Thursday, July 22, 2010

New blog style

References

After having used Blogger's default rounded corner template for a while, I thought I'd try something different. And having worked around the pathetic you-must-use-an-exact-pixel-count-for-the-widths that Blogger enforced on you, my writing now naturally flows over the page and down the side.

Let me know what you think in the comments.

Eclipse and Java 6u21 issue rolled back

References

As I noted on my InfoQ post on the subject, the issue regarding the vendor name in the Java DLL has been resolved. However, until a new build of 6u21 is available, you'll have to workaround by following the FAQ to add the permgen flags yourself, or downgrade to 6u20 in the interim.

Monday, July 19, 2010

Compression and MacZFS

References

It's been a while since I last wrote anything about ZFS (well, OK, four months) but that doesn't mean it's out of mind. Unfortunately, other things have come up recently which have taken my attention away from doing much open-source work; but recently, I managed to fix the networking in my office so that I can get up to speed again.

With that out of the way, I was able to make pretty good progress on some of the current issues in the project. In essence, these are necessary steps to do before we can tackle the real problem (of getting the version of the zpool up to date). Here's what I've done:

The most visible of these will be the new icon, which is the snowflake icon that won the popular vote from before. This will show up on new pools created; for existing pools, you may need to copy over /System/Library/Filesystems/zfs.fs/Contents/Resources/VolumeIcons.icns to /Volumes/Pool/.VolumeIcons.icns (and restart Finder) to get them showing up properly.

No less important, but perhaps slightly less visible, is the addition of GZip compression support. When the OSX implementation first shipped, it didn't have GZip support for compression (though it did have lzjb compression, which I've talked about previously, and I'll talk about it more shortly.

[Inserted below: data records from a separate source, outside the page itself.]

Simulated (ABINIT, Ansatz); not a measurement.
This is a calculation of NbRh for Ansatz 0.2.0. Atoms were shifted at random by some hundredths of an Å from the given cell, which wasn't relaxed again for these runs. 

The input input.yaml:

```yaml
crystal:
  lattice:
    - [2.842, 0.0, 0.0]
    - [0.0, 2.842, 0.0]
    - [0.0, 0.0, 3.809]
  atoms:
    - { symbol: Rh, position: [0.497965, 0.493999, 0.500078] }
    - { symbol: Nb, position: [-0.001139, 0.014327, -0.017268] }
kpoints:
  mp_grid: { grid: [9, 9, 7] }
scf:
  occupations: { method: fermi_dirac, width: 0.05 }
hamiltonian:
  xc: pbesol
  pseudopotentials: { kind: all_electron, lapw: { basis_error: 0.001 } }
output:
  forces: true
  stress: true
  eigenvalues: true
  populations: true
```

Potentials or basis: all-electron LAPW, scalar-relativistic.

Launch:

One of the key problems, though, has been referring to the build of ZFS, not least because it's changing all the time. The common identifiers floating around are 'the 119 bits' (meaning the last publicly released version from Apple) or 'the 10a286 bits' (meaning the last privately released beta version). Both of these numbers use an incrementing version number, managed by Apple's ZFS build team, which no longer exists. And whilst ZFS itself has a version number (in fact, it has two; the zpool version number, and the zfs version number. The current MacZFS implementation is still stuck at zpool version 8 and zfs version 2. Only two years behind :-)

In any case, although the versions of zpool and zfs move on, they tend to happen infrequently enough that it doesn't make sense to use them as an identifier. Instead, it's more interesting to track the tag for the nevada release; in the form of onnv_72. These get released periodically (we're still on 72, the most recent upstream one I have is 144). We can thus have some idea of where MacZFS is (and how far it's progressing) relative to upstream.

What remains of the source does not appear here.